The House of Commons held yesterday an opposition half-day debate on EU justice and home affairs measures, to further discuss the European Arrest Warrant. During the debate Bill Cash made the following interventions:

Yvette Cooper (Normanton, Pontefract and Castleford) (Lab): I beg to move,
That this House endorses the Government’s formal application to rejoin 35 European Union Justice and Home Affairs measures, including the European Arrest Warrant.

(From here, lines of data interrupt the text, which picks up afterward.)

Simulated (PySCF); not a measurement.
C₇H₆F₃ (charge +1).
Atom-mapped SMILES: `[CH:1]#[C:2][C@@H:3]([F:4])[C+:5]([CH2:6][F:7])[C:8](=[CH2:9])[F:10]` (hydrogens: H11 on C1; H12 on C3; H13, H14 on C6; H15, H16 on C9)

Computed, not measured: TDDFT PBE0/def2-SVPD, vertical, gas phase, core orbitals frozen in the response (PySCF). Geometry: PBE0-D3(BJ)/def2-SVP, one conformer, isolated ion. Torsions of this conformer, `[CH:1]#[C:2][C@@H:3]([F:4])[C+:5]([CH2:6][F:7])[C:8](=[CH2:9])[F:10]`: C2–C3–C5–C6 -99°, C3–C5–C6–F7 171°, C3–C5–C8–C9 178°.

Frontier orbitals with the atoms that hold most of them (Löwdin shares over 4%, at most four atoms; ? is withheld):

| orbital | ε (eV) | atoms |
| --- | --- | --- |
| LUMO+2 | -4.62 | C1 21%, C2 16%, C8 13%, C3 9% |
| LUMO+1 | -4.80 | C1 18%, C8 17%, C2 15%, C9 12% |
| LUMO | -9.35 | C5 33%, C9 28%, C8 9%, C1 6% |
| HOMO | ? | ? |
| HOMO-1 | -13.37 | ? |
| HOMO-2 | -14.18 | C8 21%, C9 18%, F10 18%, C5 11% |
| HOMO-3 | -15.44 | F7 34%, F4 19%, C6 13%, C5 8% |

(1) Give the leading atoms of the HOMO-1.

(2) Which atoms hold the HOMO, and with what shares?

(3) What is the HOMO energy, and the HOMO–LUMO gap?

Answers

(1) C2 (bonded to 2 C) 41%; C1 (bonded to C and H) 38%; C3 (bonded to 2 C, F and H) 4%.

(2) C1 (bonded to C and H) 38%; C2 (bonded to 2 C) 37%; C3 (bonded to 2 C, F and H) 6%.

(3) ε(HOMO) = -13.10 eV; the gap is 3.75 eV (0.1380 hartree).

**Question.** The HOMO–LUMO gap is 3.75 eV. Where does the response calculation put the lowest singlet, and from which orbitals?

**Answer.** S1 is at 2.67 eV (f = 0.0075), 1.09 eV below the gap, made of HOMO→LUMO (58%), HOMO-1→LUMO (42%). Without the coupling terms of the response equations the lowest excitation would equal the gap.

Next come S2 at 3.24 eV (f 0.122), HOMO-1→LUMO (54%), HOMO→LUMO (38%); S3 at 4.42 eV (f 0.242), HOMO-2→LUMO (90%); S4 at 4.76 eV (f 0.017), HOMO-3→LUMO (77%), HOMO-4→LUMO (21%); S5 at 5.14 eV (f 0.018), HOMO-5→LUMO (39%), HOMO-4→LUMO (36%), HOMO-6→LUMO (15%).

This is a very clear motion. In fact, it is a bit of a Ronseal motion—it does what it says on the tin. It means that today we can support 35 measures, not just 11, and it includes the three words that we were promised: “European Arrest Warrant”. It includes other measures, too: football banning orders, confiscation orders, joint investigation teams, criminal records sharing, and border information sharing so that we can secure our borders. Those are important measures, because crime does not stop at our borders—criminals do not stop when they get to the channel. I had hoped that the Prime Minister and the Home Secretary would be able to sign the motion, but the Home Secretary has written to me to say that she will vote for it. I am glad that she has decided to support our motion, although it would of course have been so much easier if she had just been straightforward in the first place.(..)

Sir William Cash (Stone) (Con): Will the right hon. Lady concede that the European Union is not a sufficient basis on which to make such judgments? What about countries such as Turkey, Canada, Australia and the United States? What is so special about the European Union that the arrest warrant should apply specifically to it, rather than to the rest of the world?

Yvette Cooper: The point is that the European Union provides us with opportunities to be able better to fight crime and get justice for British citizens and citizens right across Europe. It is good that we can ensure that our police forces can co-operate more effectively with other police forces across Europe, whether they are dealing with trafficking, drug smuggling or child protection. There are so many crimes that cross borders and so many criminals who cross borders that we think it is a good thing to be part of Europe and to have the opportunity to work more closely with other European countries to deliver that.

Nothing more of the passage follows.